Question 21.11: The piston diameter and stroke length of a single-acting rec......

Given data:

Diameter of piston                               D=100 mm = 0.10 m

Stroke length                                        L = 250 mm = 0.25 m

Diameter of suction pipe                  {d}_{s} = 60 mm = 0.06 m

Length of suction pipe                      l_{s} = 7 m

Suction lift                                          h_{s}=4\;{\mathrm{m}}

Atmospheric pressure head            h_{a tm} = 10.3 m of water

Separation pressure head              h_{s e p} = 2.5 m of water (abs)

Crank radius is given by

r={\frac{L}{2}}={\frac{0.25}{2}}=0.125\operatorname{m}

Area of piston is given by

A={\frac{\pi}{4}}D^{2}={\frac{\pi}{4}}(0.10)^{2}=0.00785\,{\mathrm{m}}^{2}

Area of suction pipe is given by

a_{s}=\frac{\pi}4d_{s}^{2}=\frac{\pi}4(0.06)^{2}=0.00283\,\mathrm{m}^{2}

Pressure head at the beginning of the suction stroke is given by

=h_{a t m}-(h_{s}+h_{a s})

where h_{a s}  is the acceleration head and is given by Eq. (21.17) as

h_{a s}=\frac{l_{s}}{g}\times\frac{A}{a_{s}}\omega^{2}r\cos 0^{\circ}                                          \left[\because \theta=0^{\circ}\right]

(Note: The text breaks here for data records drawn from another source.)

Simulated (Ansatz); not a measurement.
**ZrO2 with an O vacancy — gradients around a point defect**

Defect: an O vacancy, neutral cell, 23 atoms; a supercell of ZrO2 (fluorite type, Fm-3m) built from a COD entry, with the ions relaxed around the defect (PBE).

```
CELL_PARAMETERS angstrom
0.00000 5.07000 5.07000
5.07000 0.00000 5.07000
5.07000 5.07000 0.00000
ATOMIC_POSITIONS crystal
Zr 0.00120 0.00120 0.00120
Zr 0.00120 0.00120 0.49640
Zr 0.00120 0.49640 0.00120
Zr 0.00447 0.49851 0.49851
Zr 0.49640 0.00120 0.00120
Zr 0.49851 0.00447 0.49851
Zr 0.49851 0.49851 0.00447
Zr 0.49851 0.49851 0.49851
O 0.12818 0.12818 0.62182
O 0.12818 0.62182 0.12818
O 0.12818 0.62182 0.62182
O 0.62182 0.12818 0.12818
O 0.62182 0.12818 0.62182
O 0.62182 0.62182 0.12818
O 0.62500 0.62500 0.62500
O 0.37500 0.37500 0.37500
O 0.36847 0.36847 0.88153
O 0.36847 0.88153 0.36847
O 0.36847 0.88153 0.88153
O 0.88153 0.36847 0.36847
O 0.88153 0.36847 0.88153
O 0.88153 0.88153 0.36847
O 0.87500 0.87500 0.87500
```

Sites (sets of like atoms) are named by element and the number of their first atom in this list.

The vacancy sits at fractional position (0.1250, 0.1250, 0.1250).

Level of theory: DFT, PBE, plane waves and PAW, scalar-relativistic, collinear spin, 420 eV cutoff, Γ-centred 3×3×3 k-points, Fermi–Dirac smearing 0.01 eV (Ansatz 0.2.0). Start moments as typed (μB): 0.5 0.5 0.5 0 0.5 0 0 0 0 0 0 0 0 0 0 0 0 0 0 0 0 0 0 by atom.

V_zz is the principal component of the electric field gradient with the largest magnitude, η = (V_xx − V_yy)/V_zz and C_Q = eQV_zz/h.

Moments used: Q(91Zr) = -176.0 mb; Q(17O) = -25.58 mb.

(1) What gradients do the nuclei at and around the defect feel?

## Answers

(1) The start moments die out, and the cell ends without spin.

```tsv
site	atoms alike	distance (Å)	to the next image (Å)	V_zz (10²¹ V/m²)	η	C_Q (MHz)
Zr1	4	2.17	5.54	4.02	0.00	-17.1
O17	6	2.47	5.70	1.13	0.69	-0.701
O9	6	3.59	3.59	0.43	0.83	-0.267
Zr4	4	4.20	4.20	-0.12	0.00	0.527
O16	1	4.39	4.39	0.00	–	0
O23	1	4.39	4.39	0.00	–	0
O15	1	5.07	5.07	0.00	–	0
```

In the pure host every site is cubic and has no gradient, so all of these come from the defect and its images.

=\frac{l_{s}}{g}\times\frac{A}{a_{s}}\omega^{2}r

Since the absolute pressure head during suction stroke is minimum at the beginning of the stroke, separation can take place at the beginning of the stroke. For that the pressure head at the beginning of the stroke is equal to the separation pressure head.
Thus, one can write

h_{s e p}=h_{a t m}-(h_{s}+h_{a s})

or                                      h_{s e p}=h_{a t m}-h_{s}-{\frac{l_{s}}{g}}\times{\frac{d}{a_{s}}}\omega^{2}r

Substituting the values, we have

2.5=10.3-4-{\frac{7}{9.81}}\times{\frac{0.00785}{0.00283}}\times\omega^{2}\times0.125

or                  {\frac{7}{9.81}}\times{\frac{0.00785}{0.00283}}\times\omega^{2}\times0.125=10.3-4-2.5=3.8

or                  0.2474\omega^{2}=3.8

or                \omega^{2}{=}\frac{3.8}{0.2474}=15.3597

or                \omega={\sqrt{15.3597}}=3.919\,\mathrm{rad/s}

Rotational speed is given by

N={\frac{60\omega}{2\pi}}                                            \left[\because \omega=\frac{2\pi N}{60}\right]

={\frac{60\times3.919}{2\pi}}=37.42\;\mathrm{rpm}